Chip Dunham
A native of LaCrosse, Wis., Chip Dunham started his cartooning career in his early 20s when he decided to try his hand at magazine cartooning. Although he had no previous experience, the Milwaukee Journal Sentinel's Sunday magazine purchased six of the first 12 cartoons he produced. Several other publications also purchased his work, and Chip began to have recurring fantasies about becoming a regular cartoonist for The New Yorker.
The New Yorker saw things a little differently, however, and the speed with which his submissions were returned gave Dunham a new appreciation for the efficiency of both Federal Express and the magazine's staff. Discouraged, Dunham put cartooning aside and enrolled at the University of Wisconsin, where he received a journalism degree in 1980. After a year reporting for a small weekly paper, Dunham traded his reporter's notebook for a paintbrush and joined a friend's house painting business.

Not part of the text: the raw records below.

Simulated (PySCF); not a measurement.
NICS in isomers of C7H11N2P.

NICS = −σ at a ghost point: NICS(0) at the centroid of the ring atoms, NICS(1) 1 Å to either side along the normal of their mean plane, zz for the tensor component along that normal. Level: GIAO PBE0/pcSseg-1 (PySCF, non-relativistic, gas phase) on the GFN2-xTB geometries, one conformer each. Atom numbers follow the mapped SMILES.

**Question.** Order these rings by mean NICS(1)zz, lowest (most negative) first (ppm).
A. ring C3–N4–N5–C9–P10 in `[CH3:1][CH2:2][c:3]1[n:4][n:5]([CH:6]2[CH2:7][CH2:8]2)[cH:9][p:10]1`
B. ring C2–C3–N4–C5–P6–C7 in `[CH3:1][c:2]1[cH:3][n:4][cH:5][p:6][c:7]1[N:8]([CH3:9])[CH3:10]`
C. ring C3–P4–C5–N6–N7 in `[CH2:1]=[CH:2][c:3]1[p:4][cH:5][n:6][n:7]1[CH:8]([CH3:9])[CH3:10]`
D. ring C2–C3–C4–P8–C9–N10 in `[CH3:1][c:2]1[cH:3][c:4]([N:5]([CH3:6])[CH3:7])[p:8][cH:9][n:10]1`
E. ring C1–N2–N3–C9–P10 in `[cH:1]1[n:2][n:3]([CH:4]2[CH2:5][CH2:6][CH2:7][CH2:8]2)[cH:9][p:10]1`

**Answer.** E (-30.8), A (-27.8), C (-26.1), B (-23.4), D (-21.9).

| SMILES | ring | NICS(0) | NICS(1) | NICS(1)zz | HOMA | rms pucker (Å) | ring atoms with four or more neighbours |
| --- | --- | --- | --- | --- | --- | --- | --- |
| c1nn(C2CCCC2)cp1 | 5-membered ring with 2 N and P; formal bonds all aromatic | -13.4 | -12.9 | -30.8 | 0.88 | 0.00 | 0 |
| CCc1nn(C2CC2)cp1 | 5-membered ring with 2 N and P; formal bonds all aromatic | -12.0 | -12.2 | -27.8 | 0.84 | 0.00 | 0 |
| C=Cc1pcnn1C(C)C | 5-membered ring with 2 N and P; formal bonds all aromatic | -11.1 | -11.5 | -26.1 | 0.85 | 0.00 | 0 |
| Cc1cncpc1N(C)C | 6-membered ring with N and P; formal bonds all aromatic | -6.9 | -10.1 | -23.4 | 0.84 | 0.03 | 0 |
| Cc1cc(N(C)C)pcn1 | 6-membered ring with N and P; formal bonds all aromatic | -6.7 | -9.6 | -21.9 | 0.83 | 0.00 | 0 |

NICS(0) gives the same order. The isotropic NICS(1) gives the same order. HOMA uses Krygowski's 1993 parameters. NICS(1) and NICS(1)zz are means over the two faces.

A few years (and several great tans) later, Dunham was lured back to humor writing when his brother asked him to help write gags for his standup comedy act. The experience reawakened Dunham's interest in cartooning, and in 1989 he began developing Overboard, which chronicles the misadventures of a band of lovable, loutish pirates. In 1990, after turning down contract offers from three other syndicates, Dunham teamed up with Universal Press Syndicate to launch the strip. Overboard was nominated for Best Comic Strip in 1993 by the members of the National Cartoonists Society.
Dunham lives in Beverly Hills, Mich., with his black lab, Basil. His hobbies include erasing.